The CLI can call Typecast Timestamp TTS and save alignment data alongside the generated audio. Use this when an agent needs subtitles for Shorts, caption timing for social video, karaoke-style highlights, or lip-sync metadata.
Generate subtitles
# Save audio and SRT subtitles
cast "Hello, world. This is a test." \
--out hello.wav \
--timestamps-out hello.srt
# Save audio and WebVTT subtitles
cast "Hello, world. This is a test." \
--out hello.wav \
--timestamps-out hello.vtt \
--timestamps-format vtt
When --timestamps-format is omitted, CLI infers srt or vtt from the --timestamps-out extension and falls back to json.
Save raw timestamp JSON
cast "Hello, world. This is a test." \
--out hello.wav \
--timestamps-out hello.timestamps.json
JSON is useful when another tool will create captions, animate text, or align visuals manually.
Choose granularity
cast "Hello, world." \
--out hello.wav \
--timestamps-out hello.srt \
--granularity both
For languages without whitespace between words, such as Japanese (jpn) or Chinese (zho), use character-level timestamps for usable subtitle timing:
cast "こんにちは。世界。" \
--language jpn \
--out hello.wav \
--timestamps-out hello.srt
Caption workflow for agents
Create narration audio and captions from script.txt.
Use the CLI.
Write audio to ./video/voiceover.wav.
Write subtitles to ./video/voiceover.srt.

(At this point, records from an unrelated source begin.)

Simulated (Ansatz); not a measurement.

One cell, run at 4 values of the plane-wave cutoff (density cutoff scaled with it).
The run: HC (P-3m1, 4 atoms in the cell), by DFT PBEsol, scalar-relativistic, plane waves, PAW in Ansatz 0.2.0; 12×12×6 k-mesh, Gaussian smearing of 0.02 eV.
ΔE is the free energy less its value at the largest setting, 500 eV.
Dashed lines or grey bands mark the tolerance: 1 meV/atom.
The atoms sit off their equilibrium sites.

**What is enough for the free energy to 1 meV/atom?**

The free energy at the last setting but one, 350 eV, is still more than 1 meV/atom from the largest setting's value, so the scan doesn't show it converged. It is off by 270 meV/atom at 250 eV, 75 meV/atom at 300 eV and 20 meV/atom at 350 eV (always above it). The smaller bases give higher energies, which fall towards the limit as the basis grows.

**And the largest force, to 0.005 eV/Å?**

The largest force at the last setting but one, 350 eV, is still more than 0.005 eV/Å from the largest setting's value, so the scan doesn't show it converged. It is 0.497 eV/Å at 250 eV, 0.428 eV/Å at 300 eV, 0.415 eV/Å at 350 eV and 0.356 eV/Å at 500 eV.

Keep the subtitle file next to the audio file.
Output choices
| Output | Use when |
|---|
.srt | Video editors, Shorts/Reels/TikTok caption import |
.vtt | Web video players and browser-based previews |
.json | Custom rendering, karaoke highlights, lip-sync, downstream automation |
For social video, generate captions in the same step as audio. It keeps the final narration and subtitle timing tied to the exact same synthesis result.